Liquid-handling platform prototype, using HTML5 and NodeJS

Opentrons Platform Prototype

I helped Opentrons this past year by prototyping their liquid handling software stack. It's been a great experience and I learned some lasting lessons.

My Role at Opentrons Labworks

Beginning June 2014, I have worked with Opentrons in developing their low-cost, open-source liquid handling robot. Working with Opentrons has allowed me to spend nearly a month living and working in Shenzhen, China and HAXLR8R. Shenzhen is considered the hardware capitol of the world, and it was eye-opening to see a city completely centered around hardware manufacturing at all scales.

The Opentrons Founders

My role with Opentrons was to prototype the liquid handling platform’s software stack. This means I was responsible for the early decisions and executions of its design-file format (for writing experiments), for designing and making the robot’s interface, experimenting with how it would accurately calibrate, and finally what exactly it does on execution (aka how it moves).

Platform Overview

Below is a quick video I shot to demonstrate the prototype. All designs and software in the video (excluding the motor controller) were written by me.

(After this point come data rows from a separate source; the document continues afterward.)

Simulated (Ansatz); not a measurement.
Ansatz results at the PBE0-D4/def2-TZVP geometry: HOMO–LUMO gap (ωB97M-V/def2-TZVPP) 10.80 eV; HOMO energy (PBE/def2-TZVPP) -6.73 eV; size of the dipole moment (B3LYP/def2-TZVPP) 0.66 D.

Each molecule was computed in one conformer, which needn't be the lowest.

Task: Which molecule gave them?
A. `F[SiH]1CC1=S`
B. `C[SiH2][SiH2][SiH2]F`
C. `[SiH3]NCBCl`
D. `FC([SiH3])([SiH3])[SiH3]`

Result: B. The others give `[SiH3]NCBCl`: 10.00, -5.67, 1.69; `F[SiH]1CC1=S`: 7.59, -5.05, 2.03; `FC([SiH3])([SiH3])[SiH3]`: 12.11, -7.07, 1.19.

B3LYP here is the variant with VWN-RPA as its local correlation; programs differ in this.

Below is a diagram showing the different software blocks I developed. Each was iterated upon to reflect what the robot’s mechanical requirements, and to satisfy users’ needs.

Platform Prototype Flowchart

The file format fed in at the top ended up being a variation of the Auto-Protocol standard proposed by Transcriptics, which uses JSON to describe a protocol’s many details and procedures. Because I needed to work fast, I used NodeJS to communicate with with robot’s motorcontroller, and I created an HTML5 interface for the user to interact with. Everything written in NodeJS has since been translated to Python, and the front-end has been handed off to front-end engineers.

A Lesson Learned

This was my first time working on a real-world product/tool, and the experience has left me with one lesson that I will hold on to: Narrow down to what the core experience of the product is, and get that single part working immediately, regardless of efficiencies and tools used.

Even if it’s something that’s already been done before, or if it’s not even the entire minimum-viable-product. Get the thing doing what you say it can do, and see what you’ve learned. If you say the liquid handler can move hundreds of samples accurately, make it do that and that alone before working on any other problems.

Odds are, you will see things that you didn’t expect or previously misjudged. Everything else down the road will be built up on top of that core feature, so it’s important to not gloss over it.